Why spend money to have a backyard that looks like everyone else in the neighborhood. Let Rockin Walls create functional art that can be shared for generations. 

Quality not Quantity - One project at a time. Book now 443-291-9388 to transform your dreams into a functional living space. 

Monday, July 16, 2018

Hearting the Heart of the Wall

Hearting also referred to as packing are the heart of a proper dry laid stone construction. Hearting are the stone placed large to small to fill your voids. This keeps your structure nice and tight avoiding implosion or collapsing.
A few key notes: Pack as you go, packing should always be done by large to small stones PLACED, never use gravel it will never lock in, packing should never be taller then your front or back stone, frustrated and can't find that magic stone? Stop and pack let your mind unwind.

Sunday, June 10, 2018

2018 Balducci Bluestone Outdoor Living Space - Monkton MD

This project was Built for Nick Balducci who owns 2 Bluestone Quarries in NY. This Backyard makeover highlight all his stone except the granite cobbles and aggregated. Patio, Walkway, Seating walls, Fire pit area. 

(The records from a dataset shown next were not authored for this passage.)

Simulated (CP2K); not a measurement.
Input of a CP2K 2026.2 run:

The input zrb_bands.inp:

Patio 14'L x 24' W bluestone sheet stock (2"-4" Thick) bedded on 4" -/+ of 3/8th single washed aggregate ( called #8 in our region) Seating walls 23"-24" H with flat caps ranging from 2"- 4"H, Front aggregate walkway and fire pit area 24' circle filled with 3/4" limestone aggregate (called #57 in our region) with Jumbo Granite Cobbles 7" H x 10" L x 3.5" W +/- for all the edging. The fire pit are also has a BRAND New Product Bluestone Edging ranging from 7"H x 24" -/+ with many more options coming. The treads are Natural Cleft tops with Thermal faces 6' L from house then 5' L going to upper grass landing. Specs: 18" W set at 16" +/- walk Tread, 7" +/- Rise.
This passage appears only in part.